An Ohio jury found Petitioner guilty of one count of Attempted Murder with Firearm
Specifications; two counts of Felonious Assault with Firearm Specifications; and one count of
Having a Weapon while Under Disability. For these actions, the Trial Court sentenced
Petitioner to a total of seventeen-years in prison. Petitioner appealed his conviction. The
Appellate Court affirmed both the conviction and sentence. Petitioner asked the Appellate
Court to reconsider, but the court declined. Petitioner appealed to the Ohio Supreme Court, but
that court declined to accept jurisdiction.

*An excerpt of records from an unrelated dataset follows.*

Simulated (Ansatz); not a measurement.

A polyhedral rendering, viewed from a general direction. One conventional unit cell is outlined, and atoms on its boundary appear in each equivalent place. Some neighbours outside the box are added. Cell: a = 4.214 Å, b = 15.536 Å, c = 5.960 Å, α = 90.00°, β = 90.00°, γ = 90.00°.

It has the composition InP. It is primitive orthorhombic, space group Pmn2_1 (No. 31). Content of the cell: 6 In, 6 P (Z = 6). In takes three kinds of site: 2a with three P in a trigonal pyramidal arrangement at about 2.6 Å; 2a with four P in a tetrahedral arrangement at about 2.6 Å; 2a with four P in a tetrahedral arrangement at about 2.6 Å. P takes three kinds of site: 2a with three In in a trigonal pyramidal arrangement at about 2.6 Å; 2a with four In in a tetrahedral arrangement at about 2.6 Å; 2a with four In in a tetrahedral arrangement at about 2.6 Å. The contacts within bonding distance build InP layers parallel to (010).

On April 30, 2018, Petitioner, through counsel, filed the instant Petition for habeas
relief. He asserted five Grounds for Relief, two of which include:
GROUND ONE: Sixth Amendment. Petitioner was denied his
right to a speedy trial where a criminal complaint which charged the
same offense for which a later indictment was filed showed that
there was a lack of any diligence to notify Petitioner of the pending
criminal charges.
GROUND TWO: Sixth Amendment. Petitioner was denied his
right of confrontation and cross-examination where, at trial, the
court improperly restricted cross-examination on critical issues. In
addition, the court admitted a hearsay exhibit for consideration on
the merits of the case.
(Doc. 1, PageID: 5-7).
On June 7, 2019, the Court referred Petitioner’s Petition to Magistrate Judge Kathleen B.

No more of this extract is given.